A MAJOR trucking company in the Midwest has filed for bankruptcy, affecting 40 employees.
The company has been in business for over 80 years.
Elmer Buchta Trucking LLC, owner Transport Acquisitions LLC, and three other affiliates filed for Chapter 11 bankruptcy on September 8 in the US Bankruptcy Court for the Southern District of Indiana.
Based in Evansville, Elmer Buchta is the largest bulk hauler in Indiana with more than 300 units.
Its total 200 trucks drive a combined 10 million miles annually.
The company has operated in The Hoosier State for over 80 years.

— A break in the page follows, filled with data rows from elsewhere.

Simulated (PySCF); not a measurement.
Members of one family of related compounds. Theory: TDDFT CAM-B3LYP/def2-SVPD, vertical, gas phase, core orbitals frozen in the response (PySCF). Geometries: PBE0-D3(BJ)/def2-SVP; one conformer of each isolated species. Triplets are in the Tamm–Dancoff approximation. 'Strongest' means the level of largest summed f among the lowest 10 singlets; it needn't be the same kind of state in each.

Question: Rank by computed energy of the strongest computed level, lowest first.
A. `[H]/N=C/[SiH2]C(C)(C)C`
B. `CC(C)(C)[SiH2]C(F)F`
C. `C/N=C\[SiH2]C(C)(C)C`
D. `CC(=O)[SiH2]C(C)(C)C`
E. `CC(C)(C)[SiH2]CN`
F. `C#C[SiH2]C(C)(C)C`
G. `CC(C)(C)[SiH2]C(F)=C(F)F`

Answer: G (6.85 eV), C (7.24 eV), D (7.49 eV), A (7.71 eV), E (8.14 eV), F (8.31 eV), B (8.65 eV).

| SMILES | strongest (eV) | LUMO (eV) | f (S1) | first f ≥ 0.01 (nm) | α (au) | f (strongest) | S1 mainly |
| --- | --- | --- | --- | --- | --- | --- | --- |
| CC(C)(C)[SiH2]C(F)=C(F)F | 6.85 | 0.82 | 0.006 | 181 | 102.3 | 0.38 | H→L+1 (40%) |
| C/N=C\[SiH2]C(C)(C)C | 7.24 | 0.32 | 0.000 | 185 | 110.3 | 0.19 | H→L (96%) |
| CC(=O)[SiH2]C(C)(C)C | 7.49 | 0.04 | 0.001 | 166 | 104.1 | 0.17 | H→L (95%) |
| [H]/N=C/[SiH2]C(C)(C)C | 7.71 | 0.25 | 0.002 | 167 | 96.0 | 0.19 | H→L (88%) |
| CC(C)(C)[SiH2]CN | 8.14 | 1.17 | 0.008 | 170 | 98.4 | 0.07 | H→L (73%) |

It lists between $1 million and $10 million in assets and $10 million to $50 million in liabilities in the bankruptcy petition filing.
If Elmer Buchta cannot be saved, a full liquidation of the business would see around 40 workers laid off.
But it is not the only freight company to have experienced difficulties lately.
Last month, Yellow filed for Chapter 11 bankruptcy protection, laying off 30,000 workers.
In what The Wall Street Journal described as “American Trucking’s Largest Bankruptcy,” the Chapter 11 filing revealed estimated total assets of $2.15billion and total debt of $2.59 billion.
Bosses at Yellow pointed the finger at the Teamsters union for the company’s demise.
Around 22,000 employees were Teamsters members.
Chief executive officer Darren Hawkins claimed Teamsters leadership ”was able to halt our business plan, literally driving our company out of business.”
But the union’s general president Sean O’Brien hit back, saying: “Yellow’s dysfunctional, greedy C-suite failed to take responsibility for squandering all that cash. They still don’t.”
But it is not just freight companies that have suffered from high-profile bankruptcies in 2023.
The retail industry has also taken a hammering, with several big names closing down all their stores for good.
For example, Bed Bath and Beyond filed for Chapter 11 bankruptcy in April and permanently shuttered all 360 locations over the summer.
Tuesday Morning met the same fate, closing all 200 stores.
But David’s Bridal managed a narrow escape thanks to a buyout that has saved around two-thirds of its store footprint.